There are various possible approaches to this problem . . . we must reconsider how the doctrine of creation might lead us to conclusions about the relation between male and female that are not precisely the same as Paul’s (p. 192).

So Hays is an intellectually honest egalitarian in his willingness to interpret Paul’s meaning on Paul’s own patriarchal terms. Hays is also intellectually honest in acknowledging that Paul’s view is in conflict with Hays’s own egalitarian view.

Yet, I think Hays’s analysis represents what’s at the heart of the evangelical gender debates: whether to accept the Bible’s teaching on its own terms and to submit to its teaching even when it is radically counter-cultural. While Hays is willing to read this text on Paul’s terms, he is not willing to let Paul’s patriarchal vision have any authoritative weight over the Christian’s conscience.

While I appreciate Hays’s willingness to let Paul’s voice be heard, the implicit compromise of biblical authority makes his solution untenable for the Christian who wishes “to live on every word that proceeds from the mouth of God” (Matthew 4:4).

4 Comments

  • WLC

    WOW, I am amazed that Hays is so willing to contradict or accuse the apostle Paul of an erro in his interpretation of creation. Hays’s error is in his understanding of Paul, for it is not Paul’s interpretation but God’s that is proclaimed in 1Corinthians 11:3.

    Is Hays a member of the BGCT???

    Wade+

  • Brian

    Paul must have also misinterpreted the creation account in 1 Timothy 2:11-14.
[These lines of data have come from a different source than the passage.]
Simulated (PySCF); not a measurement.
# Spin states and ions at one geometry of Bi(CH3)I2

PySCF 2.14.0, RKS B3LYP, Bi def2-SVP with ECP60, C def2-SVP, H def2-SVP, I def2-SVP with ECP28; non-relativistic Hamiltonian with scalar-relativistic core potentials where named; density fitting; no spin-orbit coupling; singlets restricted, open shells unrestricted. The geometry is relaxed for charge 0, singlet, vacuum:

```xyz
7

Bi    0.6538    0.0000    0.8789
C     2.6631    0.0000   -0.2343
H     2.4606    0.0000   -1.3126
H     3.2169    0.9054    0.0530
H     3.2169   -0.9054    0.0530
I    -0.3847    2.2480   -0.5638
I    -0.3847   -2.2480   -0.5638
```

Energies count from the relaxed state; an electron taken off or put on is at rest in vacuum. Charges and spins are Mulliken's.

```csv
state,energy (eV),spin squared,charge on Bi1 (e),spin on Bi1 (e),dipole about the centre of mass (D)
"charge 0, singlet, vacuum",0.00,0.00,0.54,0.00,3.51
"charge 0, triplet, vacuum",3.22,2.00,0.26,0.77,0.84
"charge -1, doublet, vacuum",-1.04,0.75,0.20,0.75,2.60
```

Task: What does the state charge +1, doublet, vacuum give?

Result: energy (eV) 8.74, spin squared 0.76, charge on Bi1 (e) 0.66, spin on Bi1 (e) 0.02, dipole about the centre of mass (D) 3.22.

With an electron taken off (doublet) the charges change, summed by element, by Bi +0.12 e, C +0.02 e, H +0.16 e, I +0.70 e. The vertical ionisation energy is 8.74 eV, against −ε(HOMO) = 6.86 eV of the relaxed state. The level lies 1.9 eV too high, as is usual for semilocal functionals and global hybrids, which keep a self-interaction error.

    Unfortunately, this line of thinking is all too common in “Christian” circles. A female leader in a church once told me, “I believe God, but I don’t believe Paul.” (i.e. his teachings on women’s roles in the home and church.) A young man told me, “I heard that Paul was a misogynist.”

    The Bible says things that just plain rub us wrong sometimes. Sometimes I’d rather punch somebody in the cheek than turn the other cheek! But only when we submit ourselves to the Lordship of Christ and obey His Word will we experience true and abundant life.